A Copier template I wrote for myself for starting Python backend projects, now packaged as Flint, a small CLI on top of the same template.

This exists because scaffolding is annoying. I got tired of burning time on the same setup work over and over: project layout, pyproject, uv, ruff, tests, type checking, FastAPI setup, SQLModel when there is a database, auth wiring when the profile calls for it, Docker for local Postgres when you need it, CI.

None of that is hard. It is just repetitive. Repetitive setup is how you waste time and still end up with something inconsistent.

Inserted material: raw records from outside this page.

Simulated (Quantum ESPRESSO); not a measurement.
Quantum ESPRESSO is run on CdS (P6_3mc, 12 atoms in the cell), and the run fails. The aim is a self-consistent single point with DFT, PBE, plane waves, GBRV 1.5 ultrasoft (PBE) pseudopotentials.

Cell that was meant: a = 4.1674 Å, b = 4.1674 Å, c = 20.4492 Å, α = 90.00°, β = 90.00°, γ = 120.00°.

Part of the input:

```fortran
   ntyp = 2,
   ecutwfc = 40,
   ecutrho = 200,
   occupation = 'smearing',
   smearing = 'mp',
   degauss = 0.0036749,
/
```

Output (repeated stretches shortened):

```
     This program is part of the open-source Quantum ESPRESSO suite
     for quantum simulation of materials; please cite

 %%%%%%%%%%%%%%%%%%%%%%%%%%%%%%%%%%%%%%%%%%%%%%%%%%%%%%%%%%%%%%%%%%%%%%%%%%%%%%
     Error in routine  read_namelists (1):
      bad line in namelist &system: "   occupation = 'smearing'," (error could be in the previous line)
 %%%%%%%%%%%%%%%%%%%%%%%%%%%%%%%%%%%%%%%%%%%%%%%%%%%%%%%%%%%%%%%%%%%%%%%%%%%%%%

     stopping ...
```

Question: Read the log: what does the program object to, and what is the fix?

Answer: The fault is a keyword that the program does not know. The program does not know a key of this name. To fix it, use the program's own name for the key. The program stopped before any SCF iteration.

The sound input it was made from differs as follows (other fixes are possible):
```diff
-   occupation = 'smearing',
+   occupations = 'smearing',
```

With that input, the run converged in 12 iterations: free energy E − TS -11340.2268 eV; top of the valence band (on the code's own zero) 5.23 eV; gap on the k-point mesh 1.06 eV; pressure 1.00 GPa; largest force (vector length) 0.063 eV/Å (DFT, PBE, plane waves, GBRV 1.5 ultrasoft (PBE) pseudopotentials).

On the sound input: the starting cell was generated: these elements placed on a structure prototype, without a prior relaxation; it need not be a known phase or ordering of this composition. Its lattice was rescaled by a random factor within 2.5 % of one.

Flint is a backend-only FastAPI template that proves every generated project works, then keeps that project maintainable after the first commit.

It is not trying to be the most configurable FastAPI generator, and it is not a full-stack starter. Flint is for developers who want a typed, tested, secure, upgradeable API backend without inheriting React, five database choices, GraphQL, queues, observability vendors, or deployment machinery they need to delete.


Quick start

Prerequisites

You need the following installed before using this template:

  • uv: install with:
    # macOS / Linux
    curl -LsSf https://astral.sh/uv/install.sh | sh
    
    # Windows
    powershell -ExecutionPolicy ByPass -c "irm https://astral.sh/uv/install.sh | iex"
  • just: install with:
    # macOS
    brew install just
    
    # Linux
    curl --proto '=https' --tlsv1.2 -sSf https://just.systems/install.sh | bash -s -- --to /usr/local/bin
    
    # or via cargo
    cargo install just
  • Docker (optional). For local Postgres and Docker-based checks when you use the api or saas profiles. Install via Docker Desktop or your package manager.
  • Copier (optional). Only if you want to call Copier directly instead of flint:
    uv tool install copier

Generate a project

Recommended: uvx installs nothing permanently and pulls the published CLI.

uvx flint new my-project

Pick a profile explicitly when you need to:

uvx flint new my-project --profile minimal
uvx flint new my-project --profile api
uvx flint new my-project --profile saas

Copier-only equivalent (same template):

copier copy gh:aidrecabrera/flint my-project --trust

Set up

cd my-project
cp .env.example .env

If you chose api or saas (PostgreSQL):

just db

If the project uses a database:

just revision "initial"
just migrate

Install dependencies (Copier already ran uv sync; this is the explicit recipe if you want it):

just install

Start the app:

just dev

Then open:


What this is

This template generates a FastAPI project. You do not toggle fifteen options. You pick a profile that already encodes the big decisions: no database, api (Postgres + SQLModel + Alembic + Docker for local dev), or saas (all of that plus a real auth and user stack).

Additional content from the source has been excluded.